Lee Hardman, Currency Analyst at MUFG, notes that the yen has continued to remain on a softer footing in the Asian trading session with USD/JPY holding just below key resistance from its 55-day moving average at around the 106.35-level.

Key Quotes

“The yen is likely to remain on the defensive heading into the upcoming BoJ monetary policy meeting scheduled to take place on the 29th July. Market expectations have continued to build that the BoJ will unveil further monetary easing which was evident in a Reuters poll released overnight which revealed that 23 out of 27 analysts polled now expect further easing measures compared to around two thirds of those polled in last month’s poll. Of those analysts who do not expect further BoJ easing this month, one expects further easing in September, two in October, and one expects it some-time next year. It highlights that our analysts in Tokyo are in the minority in not expecting further BoJ until later this year. As a result, we believe that building BoJ easing expectations could be disappointed supporting our view that the yen will remain at stronger levels.

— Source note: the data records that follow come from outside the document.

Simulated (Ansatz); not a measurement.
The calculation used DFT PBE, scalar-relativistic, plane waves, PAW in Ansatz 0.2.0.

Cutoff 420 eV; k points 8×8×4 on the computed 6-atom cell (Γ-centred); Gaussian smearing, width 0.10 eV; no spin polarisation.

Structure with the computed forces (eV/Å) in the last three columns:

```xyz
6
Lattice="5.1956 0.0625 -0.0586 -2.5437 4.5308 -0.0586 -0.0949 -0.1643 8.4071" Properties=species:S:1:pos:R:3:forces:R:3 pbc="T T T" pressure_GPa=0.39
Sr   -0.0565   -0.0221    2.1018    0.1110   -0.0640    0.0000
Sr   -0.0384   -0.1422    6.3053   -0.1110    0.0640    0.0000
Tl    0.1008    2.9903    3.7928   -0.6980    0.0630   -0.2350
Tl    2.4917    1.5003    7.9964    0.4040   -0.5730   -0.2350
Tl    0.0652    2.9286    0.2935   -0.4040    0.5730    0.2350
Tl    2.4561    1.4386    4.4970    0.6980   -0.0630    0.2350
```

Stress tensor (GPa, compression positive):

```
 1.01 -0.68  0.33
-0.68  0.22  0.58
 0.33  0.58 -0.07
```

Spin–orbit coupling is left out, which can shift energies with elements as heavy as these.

The Reuters poll revealed as well that eighty percent of analysts expect the BoJ to ease via a combination of measures such as cutting rates deeper into negative territory and increasing asset purchases such as exchange traded funds. Even if the BoJ delivers further easing this month, we remain sceptical that easing measures will be aggressive enough to sustain a re-weakening of the on the yen in the current external environment of lower global yields and weak global growth. The market is likely getting ahead of itself in expecting Japan to implement helicopter money soon although policy does appear to be heading in that direction.

Japan’s ability to re-weaken the yen through intervention continues to be limited by US opposition. Bloomberg has reported comments overnight from a US Treasury official reiterating that FX markets aren’t out of line with fundamentals which does not justify intervention from G20 countries. The official clarified that the G20 meeting this week will include discussions on the near-term and long-term implications of Brexit and review potential risks to the global economy. The recent easing of yen strength is helping to ease pressure on Japan to intervene although we remain unconvinced that it will prove sustainable expecting USD/JPY to fall back towards the 100.00-level.”